What Can We Learn from the MySQL Saga?


It seems appropriate that Sweden, the original home of MySQL, should be part of the ancient Norse territories, for the MySQL open/closed code story is threatening to turn into a saga as long and as complex as Njal's.

To recap. First, came the news that MySQL was preparing to release some backup code as closed source:

Officials at Sun Microsystems, which acquired MySQL in February, confirmed that new online backup capabilities now under development will be offered only to MySQL Enterprise customers -- not to the much larger number of users of the free MySQL Community edition.

Then came the explanation from MySQL's boss, Marten Mickos:

we are contemplating a number of scenarios. And one is that it would be closed source and nobody other than us could see the source code; another is that we give the customers the source code if they like to see it, which we certainly can do; the third one is that it is GPL, we just don't ship it to other than paying customers. So there's a number of alternatives. Because we didn't have to decide yet, we didn't, that's something we'll do when the features start to get ready and we start shipping them to customers.

Now we have this from Kaj Arnö, who is responsible for MySQL's open source community relations group:

MySQL Server is and will always remain fully functional and open source,

so will the MySQL Connectors, and

so will the main storage engines we ship.

In addition:

MySQL 6.0’s pending backup functionality will be open source,

the MyISAM driver for MySQL Backup will be open source, and

the encryption and compression backup features will be open source,

where the last item is a change of direction from what we were considering before.

So what can we learn from this twisted tale?

First, that MySQL's initial announcement of the closed source code element was ill thought-out, something Mickos freely admits: “we didn't communicate this thing right, we have only ourselves to blame for this coming out the wrong way.” MySQL's later swervings are at least a sign that the company is paying attention. Moreover, as I've noted before, Mickos was very quick off the mark to start some damage limitation by contacting journalists and bloggers; that too augurs well for the future.

Another important point is that the outrage generated within the open source community did have some effect. As Mickos wrote to me in an email yesterday: “The timing of this new decision has to do with the public debate, but the actual decision is a result of on-going discussions we have and have had with core contributors and Sun's management.” This means that when the free software world sees something it doesn't like, it should shout. Whether or not the company concerned responds will vary according to the outfit and its attitude to the community. The ones better-attuned to their users will modify their behaviour, as MySQL has done; those who don't care and don't change probably won't be around for long anyway, so nothing is lost at least trying.

The final point is that MySQL's experimentation is clearly not over, even if some of the code that was to have been closed on this occasion won't be. There seems little doubt that the core MySQL code will always be open – to do anything else would be suicidal for the company. But as Mickos said to me a couple of weeks ago:

An important part of this is our and perhaps personally my belief that in terms of open source businesses it's such a new industry that we just must continue to experiment. And this is a serious experiment, but it's an experiment nevertheless. And some people say, Marten, why don't you just go back to selling support, that's the business model for open source? And I just refuse to think that that's the only way to build a business and that that's what we all should settle on, because I don't think that's a useful thing for either the customer or the vendor.

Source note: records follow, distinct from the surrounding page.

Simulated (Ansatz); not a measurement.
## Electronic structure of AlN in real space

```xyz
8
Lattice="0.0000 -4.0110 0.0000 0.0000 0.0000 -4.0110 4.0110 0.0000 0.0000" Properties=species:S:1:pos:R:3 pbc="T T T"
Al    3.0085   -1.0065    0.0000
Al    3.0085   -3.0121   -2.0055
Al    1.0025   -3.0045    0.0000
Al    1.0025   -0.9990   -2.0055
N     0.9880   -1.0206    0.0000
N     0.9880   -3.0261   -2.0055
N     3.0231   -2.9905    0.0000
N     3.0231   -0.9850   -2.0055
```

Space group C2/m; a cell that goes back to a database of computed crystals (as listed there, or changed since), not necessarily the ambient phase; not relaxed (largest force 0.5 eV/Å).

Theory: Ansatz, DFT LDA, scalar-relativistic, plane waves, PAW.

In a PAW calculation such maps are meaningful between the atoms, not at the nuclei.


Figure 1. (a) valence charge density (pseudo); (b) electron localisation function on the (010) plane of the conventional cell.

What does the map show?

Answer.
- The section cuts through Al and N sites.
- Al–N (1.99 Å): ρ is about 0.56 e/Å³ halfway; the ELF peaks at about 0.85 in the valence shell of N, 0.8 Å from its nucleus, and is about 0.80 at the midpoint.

This was not just some isolated incident that won't be repeated; juding by Mickos's remarks above, MySQL looks likely to continue with its “experiments”, testing not just what works in terms of business models, but what is acceptable to the community. Free software purists will object, but Marten has a point about this industry being young. There may well be other ways of both making money and supporting open source, and it's to MySQL's credit that it's prepared to take a few risks – and a few PR knocks - in trying to find out what they might be. I can't wait to read this saga's next chapter.